The audit deliberately does not propose fixes — it is a baseline. Closing the gaps is tracked in a separate follow-on plan (PLAN-multi-mode-parity-driveup.md, written after Phase 0 lands) so the web-frontend phases do not accidentally absorb headless-feature backlog work. The artifact is expected to be a living document: when a feature is added, its row is added; when a mode gains a feature, the cell is updated; reviewers are expected to keep it honest.

This phase is independent of Phase 1 and may run in either order or in parallel.

Acceptance: the matrix exists, every README feature appears in it, and every cell has a value.

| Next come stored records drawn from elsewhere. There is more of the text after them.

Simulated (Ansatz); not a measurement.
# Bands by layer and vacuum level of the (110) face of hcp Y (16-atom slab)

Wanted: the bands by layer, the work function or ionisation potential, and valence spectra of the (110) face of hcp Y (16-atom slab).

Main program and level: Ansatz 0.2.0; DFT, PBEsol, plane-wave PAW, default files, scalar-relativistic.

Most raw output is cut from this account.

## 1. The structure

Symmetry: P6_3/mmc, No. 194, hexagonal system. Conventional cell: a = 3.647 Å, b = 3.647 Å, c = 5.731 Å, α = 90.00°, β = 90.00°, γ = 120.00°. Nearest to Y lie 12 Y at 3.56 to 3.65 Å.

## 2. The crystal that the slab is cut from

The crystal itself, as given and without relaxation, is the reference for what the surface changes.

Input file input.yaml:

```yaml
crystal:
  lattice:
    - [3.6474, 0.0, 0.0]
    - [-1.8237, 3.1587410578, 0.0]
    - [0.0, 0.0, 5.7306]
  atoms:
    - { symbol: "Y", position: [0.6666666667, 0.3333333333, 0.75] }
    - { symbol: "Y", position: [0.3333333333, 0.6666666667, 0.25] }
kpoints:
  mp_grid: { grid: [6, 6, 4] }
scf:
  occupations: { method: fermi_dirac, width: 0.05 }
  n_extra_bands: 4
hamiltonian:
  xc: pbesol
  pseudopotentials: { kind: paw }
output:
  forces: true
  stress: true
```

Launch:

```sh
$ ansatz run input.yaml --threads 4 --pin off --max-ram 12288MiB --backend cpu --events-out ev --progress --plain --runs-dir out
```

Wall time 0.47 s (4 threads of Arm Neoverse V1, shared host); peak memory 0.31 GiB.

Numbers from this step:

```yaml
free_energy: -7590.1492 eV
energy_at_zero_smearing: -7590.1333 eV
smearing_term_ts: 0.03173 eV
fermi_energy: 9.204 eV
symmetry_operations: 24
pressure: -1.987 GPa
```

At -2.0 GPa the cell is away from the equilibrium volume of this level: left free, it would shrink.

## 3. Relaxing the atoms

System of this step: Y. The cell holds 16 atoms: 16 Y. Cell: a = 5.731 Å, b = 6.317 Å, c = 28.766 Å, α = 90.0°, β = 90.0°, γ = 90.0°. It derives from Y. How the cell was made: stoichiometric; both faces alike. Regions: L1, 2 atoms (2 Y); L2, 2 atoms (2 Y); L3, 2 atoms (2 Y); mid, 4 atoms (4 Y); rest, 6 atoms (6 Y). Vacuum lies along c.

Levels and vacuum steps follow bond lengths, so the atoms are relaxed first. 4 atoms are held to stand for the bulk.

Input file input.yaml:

Phase 1: Renderer extraction

Pull DisplaySurface, the per-channel handler structs, and the per-session orchestration code out of the ryll binary crate into a new shakenfist-spice-renderer library crate sitting alongside shakenfist-spice-{protocol,compression,usbredir}. The egui frontend continues to live in ryll but as a thin layer over the substrate; the headless mode does the same; the (yet-to-exist) --web mode will join as a third peer in later phases. No web-facing code yet — this phase is "prove the existing GUI and headless modes still work after the refactor, with all existing tests passing on all three platforms".

If extraction-as-a-crate turns out messier than expected (circular deps, lifetime headaches), fall back to in-place refactor inside the ryll crate as a single commit — same file motion, no new crate. The decision can be revisited once the substrate is moved.

This phase is independent of Phase 0 and may run in either order or in parallel.

Acceptance: cargo test --workspace passes, pre-commit run --all-files passes, GUI and headless modes work unchanged on Linux.

Phase 2: Encoder pipeline

Add a shakenfist-spice-encoder module (inside the new renderer crate) that takes a &DisplaySurface, encodes the dirty framebuffer at the 30 fps cap, and emits NAL units. Reuse the openh264 lessons from capture.rs. Wire keyframe-on-demand, since WebRTC needs a keyframe whenever a new viewer attaches. No network code in this phase — feeding the encoder from a test harness and dumping NAL units to a file is the acceptance criterion.

VP8 contingency. Before declaring Phase 2 done, run a small integration test through webrtc-rs's H.264 packetiser to confirm browser playback works. If H.264 turns out painful, swap to VP8 via vpx-encode as a single contingency commit. This pre-flight prevents Phase 3 from discovering an integration block after Phase 2 has been declared complete.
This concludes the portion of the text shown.